So isolate the illegal memory access, you could run the code via:

cuda-gdb --args python script.py args
...
run
...
bt

and post the backtrace here.
Also, I would recommend to update PyTorch to the latest stable release (1.7.1) or the nightly release, as you might be running into already fixes issues.

I tried installing OpenNMT from source with pytorch==1.7.1 and I got the error where GPU use goes to 0% and it starts using 1 cpu again.

This issue seems to be unrelated to the illegal memory access. Were you able to create the backtrace?
For the 0% utilization: your code might be bottlenecked by the data loading or any other operation. If the GPU has little work to do and is “starving” (waiting for the next input), the utilization might go to 0% in these phases.

It seems like they are related issues, the same code on the same machine runs differently on different runs getting different errors. I can try to get the illegal memory access error with a backtrace though.

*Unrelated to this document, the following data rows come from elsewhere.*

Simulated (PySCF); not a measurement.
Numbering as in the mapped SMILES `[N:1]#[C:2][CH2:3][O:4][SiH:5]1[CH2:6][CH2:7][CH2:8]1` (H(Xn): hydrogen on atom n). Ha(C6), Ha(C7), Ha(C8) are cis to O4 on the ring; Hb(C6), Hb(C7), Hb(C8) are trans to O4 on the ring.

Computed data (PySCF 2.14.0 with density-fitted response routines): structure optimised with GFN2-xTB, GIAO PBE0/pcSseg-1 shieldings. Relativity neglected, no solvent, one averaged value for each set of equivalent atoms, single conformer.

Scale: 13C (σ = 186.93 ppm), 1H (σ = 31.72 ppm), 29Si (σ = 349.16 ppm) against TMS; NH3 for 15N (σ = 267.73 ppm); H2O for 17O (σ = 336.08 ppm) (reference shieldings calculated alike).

The 0% GPU utilization issue doesn’t seem like data loading. The CPU runs at the beginning doing data loading, then it trains for 100 iterations in 300s, trains for another 100 iterations in 300s, then GPU utilization goes to 0% and no progress is made for 45 minutes. I can try leaving it running longer to make sure this isn’t an intentional part of OpenNMT training but the timing makes this seem like a bug.

It is easier for us to help you if you provide the information that we ask for. Try getting the backtrack as @ptrblck suggests.

Sorry, I appreciate the help. The solution was uninstalling Xorg:

sudo apt-get remove -y xserver-xorg-core